The Truth About Cast Iron Pans: 7 Myths That Need To Go Away
Joyce Park stashed this in Food
You do not need to treat your cast iron pans like delicate flowers! Learn the facts and cook more confidently.
Thanks for sharing. My decades-old delicate flower has never seen detergent!
Why no detergent?
Because I believed the myth that it would destroy the seasoning.
Ah but now you know. And now you can detergent it!
These are the only rules you need to know to have a successful lifelong relationship with your cast iron.
- Season it when you get it.Even pre-seasoned cast iron can do with some extra protection. To season your pan, heat it up on the stovetop until its smoking hot, then rub a little oil into it and let it cool. Repeat this process a few times and you're good to go.
- Clean it after each use. Clean your pan thoroughly after each use by washing it with soap and water and scrubbing out any gunk or debris from the bottom. I use the scrubby side of a sponge for this.
- Re-season it. Rinse out any excess soap with water, then place the skillet over a burner set to high heat. When most of the water inside the skillet has dried out, add a half teaspoon of a neutral oil like vegetable, canola, flaxseed, or shortening. Rub it around with a paper towel. Continue heating the pan until it just starts to smoke then give it one more good rub. Let it cool and you're done.
- Fry and Sear in it. The best way to keep your seasoning maintained? Just use your pan a lot! The more you fry, sear, or bake in it, the better that seasoning will become.
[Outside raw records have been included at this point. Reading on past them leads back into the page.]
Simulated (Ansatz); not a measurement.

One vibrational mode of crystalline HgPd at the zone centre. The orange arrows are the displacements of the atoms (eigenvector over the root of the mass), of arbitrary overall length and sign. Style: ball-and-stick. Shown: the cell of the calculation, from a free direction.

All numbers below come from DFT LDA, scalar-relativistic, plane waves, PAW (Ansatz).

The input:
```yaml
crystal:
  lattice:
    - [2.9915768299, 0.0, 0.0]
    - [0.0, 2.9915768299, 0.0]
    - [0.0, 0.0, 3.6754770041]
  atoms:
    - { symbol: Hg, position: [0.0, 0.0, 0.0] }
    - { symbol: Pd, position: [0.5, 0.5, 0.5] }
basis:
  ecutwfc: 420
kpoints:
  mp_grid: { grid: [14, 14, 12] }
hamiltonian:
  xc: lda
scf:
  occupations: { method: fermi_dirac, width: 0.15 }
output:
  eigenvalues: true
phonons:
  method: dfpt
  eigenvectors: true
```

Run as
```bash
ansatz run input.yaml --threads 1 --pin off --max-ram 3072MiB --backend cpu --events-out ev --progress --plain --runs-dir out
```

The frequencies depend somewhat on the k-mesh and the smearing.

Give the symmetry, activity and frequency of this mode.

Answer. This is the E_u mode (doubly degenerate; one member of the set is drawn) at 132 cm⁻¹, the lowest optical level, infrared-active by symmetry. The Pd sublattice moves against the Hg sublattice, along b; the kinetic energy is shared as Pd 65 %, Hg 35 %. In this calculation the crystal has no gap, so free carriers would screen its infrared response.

- Don't let it stay wet. Water is the natural enemy of iron and letting even a drop of water sit in your pan when you put it away can lead to a rust spot. Not the end of the world, but rust will require a little scrubbing and reseasoning. I always dry out my pan with a paper towel and coat it with a tiny amount of oil before storage.
There now, was that so hard? Now get out there and start cooking!